The Cold Start Injector is normally fired by 12V coming from the Starter (which is why you don't want to apply 12V to that line). This is the yellow wire to the Cold Start Injector. If you test that wire with a volt meter, you should have 12V (or so) there when the engine is being cranked. However, the CSI won't fire unless it also has a ground, which it gets through the Thermal Time Switch (screwed into the cylinder head between #2 and #3 intake manifold runners - should have yellow and green wires). The Thermal Time Switch only provides a ground when the engine is cold. So, in order to fire the Cold Start Injector when the engine is warm, you need to provide a ground circuit that is "made" when when you press your button. That way, you can control the Cold Start Injector when the engine is cranking without causing any other problems.

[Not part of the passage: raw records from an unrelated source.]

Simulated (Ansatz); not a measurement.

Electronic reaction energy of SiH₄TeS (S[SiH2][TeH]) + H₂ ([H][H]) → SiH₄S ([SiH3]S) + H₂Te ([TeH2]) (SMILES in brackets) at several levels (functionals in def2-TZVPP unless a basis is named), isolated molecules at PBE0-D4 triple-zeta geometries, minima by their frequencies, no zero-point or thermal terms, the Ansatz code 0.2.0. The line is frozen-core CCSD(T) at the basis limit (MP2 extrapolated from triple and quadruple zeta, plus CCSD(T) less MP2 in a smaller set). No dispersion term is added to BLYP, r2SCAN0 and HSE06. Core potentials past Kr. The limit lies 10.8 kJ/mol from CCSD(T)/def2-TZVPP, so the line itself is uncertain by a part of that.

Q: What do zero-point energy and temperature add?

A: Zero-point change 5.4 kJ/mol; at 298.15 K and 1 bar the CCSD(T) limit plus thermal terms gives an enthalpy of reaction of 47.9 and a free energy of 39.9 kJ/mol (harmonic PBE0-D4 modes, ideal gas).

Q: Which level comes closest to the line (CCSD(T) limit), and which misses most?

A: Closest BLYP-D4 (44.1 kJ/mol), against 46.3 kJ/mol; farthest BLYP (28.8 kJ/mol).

So, what you want to do is to splice a wire into the Green wire to the Cold Start Injector, run that wire to your push button (use a "normally open - momentary contact" switch that is only "on" while you are actively pushing the button) and then wire the other side of your push button to ground. Then when a) the starter is cranking, and, b)you pressing the button the Cold Start Injector will fire and you will get fuel into the engine to get it started. It will probably run roughly for a few seconds while the vapor is purged out of the fuel lines running to the injector.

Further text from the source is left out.